It took a couple of days for him to learn of the devastation, primarily because Bainbridge was gridlocked, out of power and overwhelmed by the damage. Valdosta State sent a crew of volunteers to Albany to help clean.

A few days later, Carvajal heard about Bainbridge. He sent staff to the campus, and some volunteers even left Albany to come directly to Bainbridge.

The cleanup effort has lasted almost two weeks. Seventeen Valdosta State workers were on campus, cleaning debris alongside SRTC workers.

“To have the Valdosta State guys come over—not even their own campus—and show that kind of work ethic really is very commendable,” said Wentworth.

Carvajal and Valdosta State isn’t the only aid he was impressed by.

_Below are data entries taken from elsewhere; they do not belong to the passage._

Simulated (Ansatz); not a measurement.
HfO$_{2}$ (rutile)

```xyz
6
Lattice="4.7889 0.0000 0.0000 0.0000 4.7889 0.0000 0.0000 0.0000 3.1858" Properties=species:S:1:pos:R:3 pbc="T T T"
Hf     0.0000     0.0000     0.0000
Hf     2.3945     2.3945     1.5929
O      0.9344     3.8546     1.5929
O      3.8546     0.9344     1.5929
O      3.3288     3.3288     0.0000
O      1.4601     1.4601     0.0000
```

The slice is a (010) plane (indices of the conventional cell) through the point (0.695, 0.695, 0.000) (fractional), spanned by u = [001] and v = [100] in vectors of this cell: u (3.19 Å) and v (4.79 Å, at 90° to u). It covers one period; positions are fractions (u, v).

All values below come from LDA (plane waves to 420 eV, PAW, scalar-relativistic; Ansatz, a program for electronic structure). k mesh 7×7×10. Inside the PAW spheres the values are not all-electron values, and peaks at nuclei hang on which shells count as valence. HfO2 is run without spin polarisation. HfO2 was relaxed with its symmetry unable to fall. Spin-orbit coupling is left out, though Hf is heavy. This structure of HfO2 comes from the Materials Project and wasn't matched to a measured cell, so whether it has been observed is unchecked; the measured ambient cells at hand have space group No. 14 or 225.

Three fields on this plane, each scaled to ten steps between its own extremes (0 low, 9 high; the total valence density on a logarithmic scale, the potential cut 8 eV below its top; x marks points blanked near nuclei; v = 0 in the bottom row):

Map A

With the Southwest Georgia community reeling, SRTC’s Bainbridge campus quickly became a staging location for the Georgia National Guard, Georgia State Patrol, Georgia Department of Community Supervision, and utility providers. Cots filled the Student Wellness Center and the Kirbo Center to accommodate these responders. The Georgia National Guard rallied in SRTC’s parking lot to provide ice, water, tarps, and food to victims of the storm.

As the region began to pull itself back together, it became clear, however, that SRTC’s campuses could not resume their normal operation without a herculean effort.

Immediately after the storm, the maintenance and custodial staff went beyond the call of duty, working day and night to clear and clean up the campuses even as many of their own homes were without power.

Across the 17 counties in Valdosta State’s service area affected by Hurricane Michael, Carvajal has extended a scholarship offer for applicants who experienced hardships as a result of the storm.

“We have set aside $60,000 in scholarship money for applicants from any of the 17 of our 41 counties,” said Carvajal.